President Obama’s grade for his performance on oil and natural gas issues during his first 100 days in office is a “D,” two producer groups said last Wednesday. Critics say Obama speaks with a forked tongue when it comes to oil and gas.

“It’s been a series of delays when it came to oil and gas…He has said that he does support oil and natural gas, but his actions don’t seem to support that,” a spokeswoman for a producer group told NGI.

At the top of her list was Obama’s proposal to roll back $32.6 billion in tax credits for producers to pay for renewable and alternative energy sources (see NGI, March 2). “We’re all in favor of renewables, but it can’t be at the expense of oil and gas…To penalize oil and gas is going to make it more expensive and is just going to hurt consumers.”

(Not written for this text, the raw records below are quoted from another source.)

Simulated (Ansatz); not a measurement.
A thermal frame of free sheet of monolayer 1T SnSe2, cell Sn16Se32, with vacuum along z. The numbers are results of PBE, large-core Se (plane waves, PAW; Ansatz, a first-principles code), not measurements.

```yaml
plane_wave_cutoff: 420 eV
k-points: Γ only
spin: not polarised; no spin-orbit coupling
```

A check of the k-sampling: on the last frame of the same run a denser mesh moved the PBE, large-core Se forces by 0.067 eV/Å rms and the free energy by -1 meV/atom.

The producer spokeswoman further criticized Obama for his foot dragging on access to more onshore and offshore acreage, saying these actions will only increase U.S. dependence on foreign oil, cause further loss of jobs and threaten the country’s energy security.

Another producer group official agreed that Obama’s actions have not matched his rhetoric with respect to oil and gas. “Our hope is that he fulfills promises that he made in a recent Earth Day speech and [during] his campaign” in favor of domestic production, he said.

“The policies that they have been recommending don’t go in the direction of producing more oil and natural gas,” he said, citing the proposed tax hike on producers, the withdrawal of leases in Utah and the delay in the offshore leasing program (see NGI, Feb. 16; Feb. 9).

The Obama administration “has spent its first 100 days in office throwing up roadblocks for the production of American-made energy,” said Rep. Doc Hastings of Washington, the ranking Republican on the House Natural Resources Committee.

“First, the Interior Department withdrew areas offered for 77 oil and gas leases in Utah that could cost American taxpayers millions in lost lease bids, production royalties and energy needed to offset rising imports of oil and gas. Second, the department delayed for six months the development of the new five-year leasing program for offshore drilling. Third, the department delayed the new round of oil shale research, demonstration and development leases that would help advance American technology and create high-tech jobs in Colorado, Wyoming and Utah. And finally the administration has still not expressed its opposition to a recent [Washington] DC-based court decision that canceled the current offshore drilling plan because of a lawsuit filed by Democratic allies,” he said (see NGI, April 20).

“Do these actions sound like they come from an administration that wants to ‘increase our domestic production of oil and natural gas?”’ Hastings asked.

In his Earth Day speech, Obama also said that “if we’ve got some [oil and natural gas] here in the United States that we can use, we should find it and do so in an environmentally sustainable way.”

“Wait a minute — if we’ve got oil and gas in the United States? The question isn’t if we have oil and gas; the question is if the federal government will unlock it and allow us to access our domestic sources,” Hastings said.

Sen. Lisa Murkowski (R-AK) also has become a strong critic of the administration’s energy actions. Last Thursday she protested the Obama administration’s decision to “unilaterally overturn” a Bush-era regulation that allowed federal agencies to forgo “broad interagency consultations” with the Interior Department’s U.S. Fish and Wildlife (FWS) and the National Oceanic Atmospheric Administration (NOAA) before taking any action that may affect threatened or endangered species (see related story).

Murkowski said the decision was the latest in a series of disappointing actions by the Obama administration that have raised questions about its commitment to the nation’s energy security. Other troubling actions, she noted, included the cancellation of the 77 leases in Utah; the 180-day delay of the five-year offshore lease plan; delay of a scheduled round of oil shale research and development leases; expanded federal protection of the yellow billed loon; and the determination that certain coal mining rules are “legally defective.”

Murkowski said the president has spoken frequently about the importance of producing more domestic oil and gas as the nation transitions to cleaner energy sources, but so far his actions have not matched his rhetoric. “I have watched with growing concern the actions of the administration with regard to domestic production. The actions don’t match the words.”